Let $n \in \N_{>0}$ and let $a_1, \ldots, a_n$ be elements of a set $S$.

Let $\circ$ be an associative operation on $S$.

Let the set $P_n \left({a_1, a_2, \ldots, a_n}\right)$ be defined inductively by:

$P_1 \left({a_1}\right) = \left\{{a_1}\right\}$
$P_2 \left({a_1, a_2}\right) = \left\{{a_1 \circ a_2}\right\}$
$P_n \left({a_1, a_2, \ldots, a_n}\right) = \left\{{x \circ y: x \in P_r \left({a_1, a_2, \ldots, a_r}\right) \land y \in P_s \left({a_{r+1}, a_{r+2}, \ldots, a_{r+s}}\right), n = r+s}\right\}$

Then $P_n \left({a_1, a_2, \ldots, a_n}\right)$ consists of a unique entity which we can denote $a_1 \circ a_2 \circ \ldots \circ a_n$.

Proof

The cases where $n = 1$ and $n = 2$ are clear.

Let $a = x \circ y \in P_n: x \in P_r, y \in P_s$.
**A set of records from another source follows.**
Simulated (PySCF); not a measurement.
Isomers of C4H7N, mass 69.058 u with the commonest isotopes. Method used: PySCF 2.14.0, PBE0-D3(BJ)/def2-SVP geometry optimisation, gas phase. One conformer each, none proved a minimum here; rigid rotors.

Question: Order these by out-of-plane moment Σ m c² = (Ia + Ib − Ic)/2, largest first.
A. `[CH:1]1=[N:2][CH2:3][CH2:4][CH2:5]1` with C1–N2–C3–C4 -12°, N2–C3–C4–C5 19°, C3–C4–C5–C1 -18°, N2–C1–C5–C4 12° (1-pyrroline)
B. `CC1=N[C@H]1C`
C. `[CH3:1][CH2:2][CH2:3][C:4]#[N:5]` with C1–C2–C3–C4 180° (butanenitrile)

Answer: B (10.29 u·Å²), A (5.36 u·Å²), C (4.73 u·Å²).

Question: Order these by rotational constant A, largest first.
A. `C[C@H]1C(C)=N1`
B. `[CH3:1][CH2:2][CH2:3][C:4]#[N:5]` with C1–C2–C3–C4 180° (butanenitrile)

If $r > 1$ then we write $x = a_1 \circ z$ where $z = a_2 \circ a_3 \circ \ldots \circ a_r$ by induction.

Then $x \circ y = \paren {a_1 \circ z} \circ y = a_1 \circ \paren {z \circ y} = a_1 \circ \paren {a_2 \circ a_3 \circ \ldots \circ a_n}$ (again by induction).

If $r = 1$, then by induction $x \circ y = a_1 \circ y = a_1 \circ \paren {a_2 \circ a_3 \circ \ldots \circ a_n}$.

Thus in either case, $x \circ y = a_1 \circ \paren {a_2 \circ a_3 \circ \ldots \circ a_n}$ which is a single element of $P_n$.

Hence we see that $\map {P_n} {a_1, a_2, \ldots, a_n}$ consists of a single element.